News

22.02.16

Single departmental ‘laundry lists’

Business plans published for every Whitehall department on Friday have already been harshly criticised for giving civil servants a hard time while blocking the public from holding the government to account.

The ‘single departmental plans’ were published last week after John Manzoni, Civil Service chief executive, argued they would provide a “single, clear roadmap” by bringing together efficiency, spending round and activity plans into one document per department.

“Crucially, since SDPs are completely aligned with the Spending Review, they will enable us to bring together inputs (especially funding) with outputs – thus making clear the trade-offs and choices. If we do them well, they will show the choices we must make to ensure we can deliver what we promise over the next period,” he said in a blog last year.

But these plans, published while the Commons was in recess, suffered a humiliating blow less than a day after they came out – with the Institute for Government’s deputy director, Julian McCrae, saying they are “little more than a laundry list of nice-to-haves, giving no sense of ministerial priorities”.

McCrae said it was possible to identify more than 60 separate priorities in Theresa May’s plan for the Home Office, and close to 100 in Patrick McLoughlin’s plan for the Department for Transport.

“Worse still, many of these individual priorities are little more than waffle, which is no use either to civil servants trying to implement the government’s agenda or to the public trying to hold them to account,” he said.

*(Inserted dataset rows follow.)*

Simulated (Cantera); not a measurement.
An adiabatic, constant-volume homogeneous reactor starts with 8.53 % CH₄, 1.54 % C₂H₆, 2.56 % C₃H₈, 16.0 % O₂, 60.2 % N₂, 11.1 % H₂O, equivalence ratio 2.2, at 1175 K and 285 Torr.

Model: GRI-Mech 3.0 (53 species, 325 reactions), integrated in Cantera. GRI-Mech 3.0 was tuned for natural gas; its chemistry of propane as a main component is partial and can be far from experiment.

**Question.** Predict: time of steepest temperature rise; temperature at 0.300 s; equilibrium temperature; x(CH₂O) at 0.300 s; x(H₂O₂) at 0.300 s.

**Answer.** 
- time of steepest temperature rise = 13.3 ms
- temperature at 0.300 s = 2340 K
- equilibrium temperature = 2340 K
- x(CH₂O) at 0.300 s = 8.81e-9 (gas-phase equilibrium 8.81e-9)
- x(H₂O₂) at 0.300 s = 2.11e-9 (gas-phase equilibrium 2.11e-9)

The Financial Times also had sources over the weekend saying the single plans (originally intended to build on concrete business plans to reflect government spending) were falling in the hands of ministers keen on including unclear manifesto commitments in their documents – such as “reduce immigration to the tens of thousands”.

Yet other Whitehall officials said they would show progress against real objectives rather than transforming goals into tick-box exercises.

As well as coming out during the peak of the EU summit in Brussels, the plans were also published on the afternoon of a Friday when the Commons was in recess – but Cabinet Office insiders insisted they were simply published as soon as they were completed.